As with all his most successful works, in East Wind Over Weehawken, Hopper maintains a strong sense of place and an overt realism, while seeking to capture what he described in 1933 as "the most exact transcription possible of my most intimate impressions of nature." (as quoted in L. Goodrich, Edward Hopper, New York, 1967, p. 161) Here he masterfully elevates a commonplace subject to express the realities of post-Depression life in America.
Hopper acknowledged East Wind Over Weehawken as one of his most important paintings, writing, "I have always thought of it as one of my best pictures." (unpublished letter to Joseph T. Fraser, April 8, 1952) This sentiment was echoed in 1952 by his long-time dealer, Frank Rehn, who commented, "East Wind Over Weehawken is certainly one of the most Hopperesque canvases he has ever painted." (unpublished letter to Joseph T. Fraser, March 12, 1952)
Hopper's early years were spent studying at the New York School of Art under Robert Henri, the leading promoter of the Ashcan School. Here he learned about the American realist tradition that began with Thomas Eakins, who Hopper later acknowledged as "one of his heroes" (as quoted in D. Ottinger, et al., Hopper, Paris, 2012, p. 20) and gained an appreciation for the work of Edouard Manet alongside young luminaries that included Gifford Beal, George Bellows, Rockwell Kent and Guy Pène du Bois. Although the mature style of East Wind Over Weehawken marks a distinct departure from Henri's painterly and bravura depictions of the gritty side of the city, the work reflects Hopper's lifelong adoption of one of the older artist's central teachings: to paint the city and street life he knew best. Henri's early encouragement to look to his surroundings for subject matter stayed with Hopper throughout his career, and the subjects of many of his great works, including East Wind Over Weehawken, are those of quotidian, distinctly American scenes which moved him.

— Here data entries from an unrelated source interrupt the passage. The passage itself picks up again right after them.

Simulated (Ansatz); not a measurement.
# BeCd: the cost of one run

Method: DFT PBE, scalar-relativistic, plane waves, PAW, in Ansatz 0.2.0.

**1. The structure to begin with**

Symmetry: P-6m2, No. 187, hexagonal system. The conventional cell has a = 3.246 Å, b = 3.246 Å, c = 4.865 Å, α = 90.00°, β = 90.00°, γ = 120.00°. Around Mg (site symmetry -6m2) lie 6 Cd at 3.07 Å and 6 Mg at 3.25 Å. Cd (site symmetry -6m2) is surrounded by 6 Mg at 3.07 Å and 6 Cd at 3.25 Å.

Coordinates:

While Hopper's early pictures directly demonstrate Henri's influence with their focus on the bustle of the city, mature works such as East Wind Over Weehawken demonstrate a fundamental shift in both his choice of and his approach to his subject. This distinguished Hopper from his contemporaries and accounts for his singular and lasting artistic vision. In East Wind Over Weekhawken he takes as his subject a sleepy New Jersey town across the Hudson River from Manhattan, where he had traveled on the ferry, seeking architectural inspiration for the home and studio that he and his wife, Jo, were getting ready to build in South Truro on Cape Cod. Here Hopper depicts a characteristically overlooked area on the fringe of the thriving urban hub, presenting an image of the banal reality of American life that captures the overarching character and condition of mid-century existence in the United States.
Hopper's persistent interest in the vernacular in works such as East Wind Over Weehawken further distinguished him from his peers and set him apart from the artistic movements of the 1930s and 1940s. Lloyd Goodrich wrote of Hopper's distinct style and vision, "His art was based on the ordinary aspects of the contemporary United States, in city, town, and country, seen with uncompromising truthfulness. No artist has painted a more revealing portrait of twentieth-century America. But he was not merely an objective realist. His art was charged with strong personal emotion, with a deep attachment to our familiar everyday world, in all its ugliness, banality, and beauty." (Edward Hopper, New York, 1967, p. 15)
In East Wind Over Weehawken Hopper presents a quiet street in the "cold raw weather" of a March afternoon. While the houses are all in good order, the financial woes of the town's inhabitants are indicated by the "For Sale" sign and the unkempt lawns. There are no cars on the street or people visible on the porches or in the houses' windows. The only human presence is a distant group of figures at far left, imbuing the work with an eerie silence. Similar to the "For Sale" sign that is vexingly difficult to read, it is impossible to discern for what purpose the group of people at far left has convened. Hopper deliberately crops the image so that the answer appears to be just beyond the edge of the canvas, introducing an unresolved narrative that simultaneously entices and rebuffs the viewer as he or she continually tries to decipher the scene.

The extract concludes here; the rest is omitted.